Scampering out in the street, the argumentative little nine year old picked up the fifty cent piece and threw it back at his mother. He wanted his own quarter back, not money that wasn’t his.
Jesusa blew her top and chased after her son, screaming, “Huerco cabron chingado!” (You worthless little son-of-a-bitch).
Being much faster than his mother, Ernesto leaped and splashed across a big puddle which stopped his mother dead in her tracks. The furious Jesusa picked up an empty Coke bottle and hurled it at her son, missing, only to discover that the huerco cabron chingado threw it back at her. He was being a real brat and the loving mother was madder than ever.
Ernesto ran around the corner of the block accompanied by his Mother’s swearing and circled back to his house, where he climbed up the ceramic drain pipe that led to the one bathroom window, he locked himself in and waited for the screaming and yelling of his mother and the neighbor to die down. What he didn’t know was that his mother was baiting a trap for him with the help of Lupita Corona, the neighbor woman upstairs and across the hall.

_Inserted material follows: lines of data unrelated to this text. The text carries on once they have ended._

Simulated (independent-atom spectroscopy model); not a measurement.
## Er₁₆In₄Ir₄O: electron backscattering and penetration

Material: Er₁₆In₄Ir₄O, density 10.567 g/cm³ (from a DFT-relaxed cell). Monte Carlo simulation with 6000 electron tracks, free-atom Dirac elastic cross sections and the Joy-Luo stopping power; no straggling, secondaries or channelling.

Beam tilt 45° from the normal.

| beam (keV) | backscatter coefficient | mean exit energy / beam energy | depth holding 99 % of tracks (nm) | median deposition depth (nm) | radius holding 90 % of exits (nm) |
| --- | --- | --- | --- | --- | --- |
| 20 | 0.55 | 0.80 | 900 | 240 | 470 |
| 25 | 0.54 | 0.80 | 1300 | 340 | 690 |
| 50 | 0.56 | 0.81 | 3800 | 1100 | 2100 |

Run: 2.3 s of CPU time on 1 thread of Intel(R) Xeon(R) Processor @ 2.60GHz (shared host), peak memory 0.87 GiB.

Little Ernesto had not had a bite to eat that morning., he was feeling pangs of hunger, and soon the smell of cooking beans and frying tortillas drifted under the door of his toilet sanctuary. Not caring much whether he went to school or not, he knew he had been feeling argumentative all morning. What was bothering him now, filling all of this thoughts, was food.
“Ernesto,” he heard Lupita’s voice call out, “I have some nice beans, and the tortillas are ready. Would you like to eat some? They are very good. I am having some.”
The young boy ignored the invitation the first time, but the delicious smells grew stronger, more enticing, and the second time he was invited he unlocked the door and joined Lupita in her apartment. Starving the way he was, he thought it very kind of her to share her frijoles with him.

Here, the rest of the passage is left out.